Key Points
- Apple plans to launch its in-house modem with the iPhone SE by next spring. The iPhone SE will receive its first update since 2022.
- Apple aims to phase out Qualcomm’s modems by 2027 completely.
- Qualcomm shares fell 1.31% after the news, reflecting market concerns.
- Qualcomm has been diversifying its revenue streams, but analysts warn that this move could significantly affect its long-term profits.
Qualcomm Incorporated (NASDAQ:QCOM) shares dipped by approximately 1.31% or 2.10 to $158.29 following a Bloomberg report indicating that Apple Inc. (NASDAQ:AAPL) plans to introduce its in-house modem system by next spring. The debut will begin with the iPhone SE, marking the entry-level smartphone’s first update since 2022.
This development signals a strategic shift for Apple, which has relied on Qualcomm’s modem technology for years. According to sources cited in the report, the iPhone maker aims to roll out increasingly advanced chips progressively and plans to fully replace Qualcomm’s components by 2027.

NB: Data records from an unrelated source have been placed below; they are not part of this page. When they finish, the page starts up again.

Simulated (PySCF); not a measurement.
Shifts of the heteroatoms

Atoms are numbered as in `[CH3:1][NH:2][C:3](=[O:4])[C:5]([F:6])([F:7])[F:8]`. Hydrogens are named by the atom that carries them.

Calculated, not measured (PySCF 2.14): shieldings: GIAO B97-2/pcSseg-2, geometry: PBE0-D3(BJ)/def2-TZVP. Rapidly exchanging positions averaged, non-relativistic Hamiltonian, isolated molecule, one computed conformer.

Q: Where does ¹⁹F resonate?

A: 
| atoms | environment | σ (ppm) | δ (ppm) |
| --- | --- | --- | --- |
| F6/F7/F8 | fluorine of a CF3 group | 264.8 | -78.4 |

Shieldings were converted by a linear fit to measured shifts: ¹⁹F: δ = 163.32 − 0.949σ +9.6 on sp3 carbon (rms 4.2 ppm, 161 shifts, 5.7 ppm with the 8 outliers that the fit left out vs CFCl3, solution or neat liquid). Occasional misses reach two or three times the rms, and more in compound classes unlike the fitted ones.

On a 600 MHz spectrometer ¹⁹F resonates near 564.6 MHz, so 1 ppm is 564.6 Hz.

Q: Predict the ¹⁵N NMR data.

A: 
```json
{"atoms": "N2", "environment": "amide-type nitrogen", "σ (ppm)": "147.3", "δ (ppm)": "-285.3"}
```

Qualcomm, a leader in mobile connectivity solutions, has been preparing for such a shift by diversifying its revenue streams to reduce reliance on Apple. Analysts have previously warned that Apple’s move to in-house modems could considerably impact Qualcomm’s profitability in the coming years.
Last month, an analyst from President Capital Management highlighted the substantial financial risks Qualcomm faces should Apple successfully phase out its modems. This adds pressure on Qualcomm as Apple’s adoption of its own technology threatens a lucrative and longstanding partnership.
The transition reflects Apple’s broader strategy of bringing critical components in-house to gain greater control over its supply chain and reduce dependency on external suppliers. For Qualcomm, the anticipated rollout raises questions about its future role in a market increasingly defined by vertical integration.